The exhibition will explore relationships between ideas, drawings, buildings and places, and the different ways in which images were used in Bawa’s work. More than 120 documents from the Bawa archives will be displayed, including a section on unbuilt work and the architect’s photographs from his travels, the statement added.

The exhibition was first presented in Colombo during February-April 2022. The Geoffrey Bawa Trust received financial support from Kohler India for the exhibition in New Delhi.
Though Bawa’s work has been exhibited at many venues in India, Sri Lanka, the UK, the US, Australia, Brazil, Singapore and Germany, this is the first exhibition to focus on the architect’s archives
and the first retrospective exhibition of his work internationally since 2004.
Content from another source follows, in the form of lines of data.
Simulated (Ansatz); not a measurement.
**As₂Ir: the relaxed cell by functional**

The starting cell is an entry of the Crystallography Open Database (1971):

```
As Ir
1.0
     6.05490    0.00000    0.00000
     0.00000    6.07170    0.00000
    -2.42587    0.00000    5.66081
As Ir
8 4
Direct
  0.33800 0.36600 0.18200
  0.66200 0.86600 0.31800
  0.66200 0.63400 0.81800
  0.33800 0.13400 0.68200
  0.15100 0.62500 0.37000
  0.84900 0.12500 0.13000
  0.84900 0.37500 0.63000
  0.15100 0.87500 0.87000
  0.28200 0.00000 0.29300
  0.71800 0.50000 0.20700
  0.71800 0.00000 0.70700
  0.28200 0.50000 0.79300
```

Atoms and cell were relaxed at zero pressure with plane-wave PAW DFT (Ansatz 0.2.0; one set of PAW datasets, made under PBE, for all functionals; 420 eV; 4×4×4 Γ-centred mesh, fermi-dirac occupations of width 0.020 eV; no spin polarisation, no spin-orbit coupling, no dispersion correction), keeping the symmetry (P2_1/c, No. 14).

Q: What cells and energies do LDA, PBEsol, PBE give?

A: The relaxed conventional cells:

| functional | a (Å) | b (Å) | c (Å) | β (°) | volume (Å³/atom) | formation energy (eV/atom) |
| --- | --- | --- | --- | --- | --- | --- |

Bawa came to architecture late, qualifying at the age of 38 in 1957, but soon established a reputation as an inventive architect through his prototypes for buildings in a post-independence context. His work includes hotels, houses, schools, universities, factories, offices, public buildings and the new Sri Lankan Parliament.
One of Bawa’s most impressive achievements was the garden at Lunuganga, which he fashioned from an abandoned rubber estate over a period of 50 years. Two years before he died in 2003, Bawa received the special chairman’s award in the eighth cycle of the Aga Khan award for architecture.